Sunday, October 2, 2011

The Cruise on the Emmylou

When the boys returned we headed down to the port and purchased our tickets for the one hour cruise on the Emmylou. This is the restaurant, Oscar W, where we had dinner the night before - and where I left my purse on a chair - I went back and retrieved it.


The P.S. Emmylou is a Murray River paddlesteamer, driven by a completely restored 1906 steam engine, and built to the highest world classification standards. She was built locally during 1980-82 in the style of the 19th century paddleboats, and is perfectly at home in the Port of Echuca, residing with the very few remaining paddlesteamers of the past. She is 30 metres long and 10 metres wide, steel hulled and timber decked.

The Emmylou is in fact the only wood-fired paddlesteamer in the world offering regular overnight cruising. Fuelled by redgum logs and named after US country and western singer Emmylou Harris.
http://www.murrayriver.com.au/murray-river-paddle-steamers-965/





This next photo is for Fiona...........
P.S. Pevensey is named after a sheep property on the Murrumbidgee River called Pevensey Station.In the old days P.S. Pevensey carried 120 tons of cargo. The Pevensey collected bales of wool from station properties and brought them to the Echuca wharf. At the Port of Echuca the wool was loaded onto trains and taken to Melbourne for shipping overseas.

The Pevensey is special because it is an authentic paddlesteamer with its original steam engine. Today the Pevensey is known to people all over the world for its role as “Philadelphia” in the Australian television mini-series ‘All the River Run’, made in Echuca in 1982-1983.

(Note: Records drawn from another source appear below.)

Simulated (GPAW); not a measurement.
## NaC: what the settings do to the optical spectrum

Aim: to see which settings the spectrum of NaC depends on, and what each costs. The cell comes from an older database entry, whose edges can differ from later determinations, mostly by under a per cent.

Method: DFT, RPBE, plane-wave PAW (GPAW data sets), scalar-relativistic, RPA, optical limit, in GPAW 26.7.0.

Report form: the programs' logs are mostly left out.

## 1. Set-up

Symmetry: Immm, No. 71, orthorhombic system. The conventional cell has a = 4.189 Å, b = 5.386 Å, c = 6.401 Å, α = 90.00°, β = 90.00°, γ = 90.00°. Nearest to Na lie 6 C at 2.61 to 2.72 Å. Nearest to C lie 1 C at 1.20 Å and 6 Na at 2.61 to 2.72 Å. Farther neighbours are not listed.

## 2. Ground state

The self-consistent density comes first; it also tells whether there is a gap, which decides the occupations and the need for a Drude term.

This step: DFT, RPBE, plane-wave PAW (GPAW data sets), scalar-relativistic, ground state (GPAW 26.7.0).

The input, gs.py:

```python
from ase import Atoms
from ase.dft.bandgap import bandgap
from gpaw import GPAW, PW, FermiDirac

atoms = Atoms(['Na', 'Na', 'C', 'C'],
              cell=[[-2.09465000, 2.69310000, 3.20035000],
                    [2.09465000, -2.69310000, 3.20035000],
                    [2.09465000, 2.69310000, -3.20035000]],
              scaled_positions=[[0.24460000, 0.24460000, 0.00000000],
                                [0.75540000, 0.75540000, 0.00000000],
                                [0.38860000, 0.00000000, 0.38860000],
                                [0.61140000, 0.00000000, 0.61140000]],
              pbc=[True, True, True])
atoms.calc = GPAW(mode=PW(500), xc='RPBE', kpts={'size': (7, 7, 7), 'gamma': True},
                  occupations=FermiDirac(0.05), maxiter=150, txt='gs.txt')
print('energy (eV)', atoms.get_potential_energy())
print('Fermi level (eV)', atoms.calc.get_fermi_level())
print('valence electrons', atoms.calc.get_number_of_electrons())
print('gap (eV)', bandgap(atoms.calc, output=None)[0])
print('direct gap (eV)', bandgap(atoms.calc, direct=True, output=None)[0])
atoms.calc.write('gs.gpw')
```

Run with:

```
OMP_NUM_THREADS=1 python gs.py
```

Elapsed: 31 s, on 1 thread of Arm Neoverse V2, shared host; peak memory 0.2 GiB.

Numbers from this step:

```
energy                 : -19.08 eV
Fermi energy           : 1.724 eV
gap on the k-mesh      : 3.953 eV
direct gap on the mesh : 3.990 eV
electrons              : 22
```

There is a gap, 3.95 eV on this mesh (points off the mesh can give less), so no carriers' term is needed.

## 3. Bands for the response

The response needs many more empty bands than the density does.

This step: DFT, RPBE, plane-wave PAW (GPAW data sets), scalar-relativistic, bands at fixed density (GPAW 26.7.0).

 There were hundreds of trees like this one, just holdijng on. No wonder we used to be frustrated as kids when we went yabbying in the Condamine and the little suckers would pull the meat on the end of the string into the tree roots just like these.
 The Murray River flag first appeared at Goolwa to honour the first Paddle steamer on the Murray River, the Mary Ann, on the barge Eureka. It is the only flag in the world named in honour of a river.


The flag was described by a reporter of the Australian Register as "the flag bears a red cross with four horizontal blue bars. The Cross being charged with five stars as emblems of the colonies while the upper corner, is taken up with British connections which is depicted by the Union Jack. It has been named, we understand, the Murray River flag and it has been said that the blue bars represent the four major rivers that run into the Murray river, the Murrumbidgee, Lachlan and the Darling."



 This sign marks the point at which we were 1712 km from the mouth of the Murray.
 This boat went past as we were walking away, blowing her steam and her horn. It's a magnificent sound and gives me a chill!!
Now my dream of sailing on a paddleboat on the Murray River has come true. I don't know what inspired the dream. Maybe it was because I grew up on a riverbank; maybe it was the tv series "All the Rivers Run" that I watched as a 20year old; I suspect it was a combination of both mixed in with a love of all things Australian:

Music
Bushwackers, Ants Bush Band etc;

Poetry
Henry Lawson (Andy's Gone With Cattle, The Glass on the Bar, Sweeney (that my Dad used to sing when he'd had a few too many Pilseners), Mary Called Him Mister, Middleton's Rouseabout, Scots of the Riverina, The Shearer's Dream (that I have a memory of my Grandmother reciting);
Banjo Paterson (Waltzing Matilda (I once bought a reproduction of the original transcript of the music, intending to one day have it framed - that might be my Christmas present this year if the framer is able to flatten out the page after it being rolled up in a cylinder for twenty odd years), The Man, Clancy (that I once recited for a family friend to tape) and my all time favourite, Lost, from where this blog gets her name - "The old man walked to the sliprail and peered up the darkening track "-and I have a very strong recollection of my Grandfather reciting it. I can still hear his voice and inflection at certain intervals and the desperation of the mother that he was able to portray.
Anonymous - My Brother Ben and I - another poem recited by my Grandfather that used to send shivers up and down my spine. I tried to pick out a verse to post but I couldn't choose a favourite - so I guess I now have a good idea for some future posting - my favourite Australian poems in full. Bet you're all looking forward to that one!!!
Bernard Espinasse - Marion Lee - "To the Wanderer's Rest at the foot of the Rise...." - again recited with passion by my GF. As a ten year old, I wanted to be as brave as Marion Lee.
I think it was GF, William Thomas Wormwell, who planted my love of bush poetry all those years ago. Nowadays, if I hear a bush poet, no-one comes near "Farth".

Legends
Well there's only one really - Ned.

Now that I've had a nice time reminiscing about my childhood I'm off outside to plant - lettuce x 2 punnets, roma tomatoes (because I had such great success with them two years ago and haven't really matched since), zucchini, cucumber, silverbeet, basil, thyme, sage and some thumbelina zinnia.

1 comment:

Fiona said...

Thank you for the photo Mare ... I'm going to have to track me down a copy of All the Rivers Run now I think. Sounds like you had a wonderful time, another location to add to my "must see" list.
Loved the Murray River flagpole, very rustic, also your poetry favourites are some of my own. I often mutter under my breath to Matthew "hadn't any opinions, hadn't any ideas".